An investigation into the favorite idiom of America’s favorite pastime

On the eve of this year’s All-Star Game, White Sox pitcher Chris Sale, who had been tapped to start for the American League, divulged his game plan.

“I plan on just letting it eat for an inning, just getting after it,” Sale said.

It was an odd thing for someone as skinny as Sale to say, but “let it eat” has a particular place in the baseball lexicon, the same culture that brought us idioms like “wormburner” and “duck snort.” So what does it mean?

“I think you’ll hear it in a lot of sporting events when you’re just going out there and letting your game go, giving it all you’ve got, maybe max effort,” said Cubs pitcher Kyle Hendricks.

“Letting it eat is just going out there and letting everything go, giving it all you’ve got, not holding anything back,” said Astros catcher Jason Castro.

When I asked Castro about the phrase, he looked at me like I’d just beamed in from outer space. “Let it eat” is a fixture of baseball slang; asking a ballplayer about it is like asking any person off the street to define “OK.”

“I can’t even remember the first time I heard it,” Castro said. “If you’ve been around the game of baseball, you’ve probably heard it for as long as you’ve played.”

Both Hendricks and Castro say the phrase is just something they absorbed during high school ball, or even earlier, but neither knows where it came from.

Longtime baseball broadcaster Mike Ferrin, now the studio host for the Arizona Diamondbacks’ pre- and postgame shows, thinks “let it eat” is a variation on “let the big dog eat,” a phrase popularized in golf by the 1996 movie Tin Cup.

“I would venture to guess that the first person who said it was a hitting coach, somewhere, who also happened to play golf,” Ferrin said.

In fact, “let the big dog eat” goes back even further than Tin Cup, at least to 1993’s Rookie of the Year, and probably even further than that.

“Etymology is always a tricky thing — usually what happens is there are lots of competing versions, some of which are made up and some of which have some sort of credence,” said Michael Furman, a Mellon Fellow and visiting professor at the College of Wooster in Ohio. As a linguist, Furman studies slang, including in the world of sports.

The purpose of slang, Furman says, has to do with a linguistic concept called indexicality, or the use of a word, phrase, or other signal to indicate meaning within a certain context.

“Whenever you use a word or utter a phrase, you’re indexing a particular kind of identity on a few different levels. On the one hand, you’re indexing this cultural discourse of sports knowledge, but at the same time, you’re also indexing this idea of masculinity,” Furman said, noting that “let it eat” is an aggressive phrase, and the sort of unreserved, balls-to-the-wall action it describes has a certain masculine quality to it.

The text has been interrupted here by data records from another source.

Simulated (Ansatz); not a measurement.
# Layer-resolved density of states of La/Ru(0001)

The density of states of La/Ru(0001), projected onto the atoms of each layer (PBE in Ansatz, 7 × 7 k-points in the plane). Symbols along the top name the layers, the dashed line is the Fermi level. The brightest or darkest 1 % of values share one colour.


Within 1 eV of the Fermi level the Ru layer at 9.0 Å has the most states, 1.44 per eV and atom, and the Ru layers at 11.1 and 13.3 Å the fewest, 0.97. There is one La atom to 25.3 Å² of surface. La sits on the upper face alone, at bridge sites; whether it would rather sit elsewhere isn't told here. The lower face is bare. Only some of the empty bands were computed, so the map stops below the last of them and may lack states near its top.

Both Hendricks and his teammate, catcher Miguel Montero, made a point to say that “let it eat” carries the connotation of sacrificing control for brute force.

“A lot of guys let it eat, but at the end of the day, it doesn’t matter how hard you throw,” Montero said. “You have to make pitches. You can let it eat as much as you want, but that fastball’s going to get hit.”

Phrases like “let it eat” serve two functions. The first is efficiency of communication. Even a one-sentence definition of “let it eat” takes way longer to say than a three-word, eight-letter idiom that is frequently intelligible even to people who are hearing it for the first time.

“Typically, especially when you hear someone use it in context, it’s fairly easy to at least gain some sort of understanding of what they’re talking about,” Castro said.

Consider this 2012 story about Nate McLouth, then of the Baltimore Orioles, who distilled a back and forth with his Triple-A manager to a few words by simply asking, “Let it eat?

The second function is gatekeeping.

“Slang is a way that you can position yourself as being part of the insider club,” Furman said. “In addition to that, not only are you positioning yourself, you’re also positioning your interlocutor, because either they get it or they don’t.”

This is particularly true in the world of baseball.

“If you use the wrong turn of phrase with the wrong in person in baseball, they’re going to look at you askew for a long time,” Ferrin said. “You’re going to have to overcome a lot to prove that you know what you’re talking about.”

As more baseball coverage has appeared on cable TV and the internet, though, the game’s jargon has seeped out for public consumption like never before.

“You start to hear some of these terms pop up on MLB Network and people start copying them,” Ferrin said. “When you have that many former players analyzing the game and having 24-hour-a-day access to it, a lot of those slang terms from the clubhouse start to come out.”

Ferrin also cited the increasing popularity of prospect coverage as a factor. These writers interact mainly with scouts and minor league coaches, both of whom are more likely to use slang than players and managers. The prospect writers pick up sayings that get tossed around on back fields, but might not make it into a TV interview, and then they repeat them to their readers.

“Maybe it’s the modernization of coverage, like maybe we’re just more interested in the lingo of the clubhouse than previous generations were. … [Maybe] someone who’s a little younger would want that, because it captures the identity of the clubhouse,” Ferrin said.

Of course, as baseball slang gets popularized, the language inside the clubhouse changes, because the more people use a phrase, the less useful it is for communicating insider status.

“Because it’s indexing a particular identity, who uses it is very important,” Furman said. “So if it’s the cool people who are using it, it has a cool cachet to it.”

If the right people use a phrase, it can take on a life of its own just as an inside joke, even if it’s not as convenient a communication tool as “let it eat.”

“I was talking to someone with a team who said they have a guy within their organization who adds ‘Johnny’ to everything,” Ferrin said. “Like, ‘He drove in 24 Johnnies,’ or ‘He had a run-scoring Johnny.’ It doesn’t make any sense, but they love it in the organization. … I think it depends on who gets tickled by it and who lets it move from there.”

On the flip side, if uncool people are using it, that cachet can go away quickly. This is the process at work in the comedy classic Mean Girls, where the hapless gossip Gretchen Wieners is told, “Stop trying to make ‘fetch’ happen. It’s not going to happen.”

“The reason it’s not a thing is nobody cares about Gretchen,” Furman said.

So, enjoy “let it eat” while you can. Just by us outsiders knowing it exists, we’ve devalued its cachet. Like an army of uncool dads, we’ll be left saying “let it eat” long after ballplayers have moved on to something else.

Because of a production error, the final few paragraphs of this piece were originally not included on this page.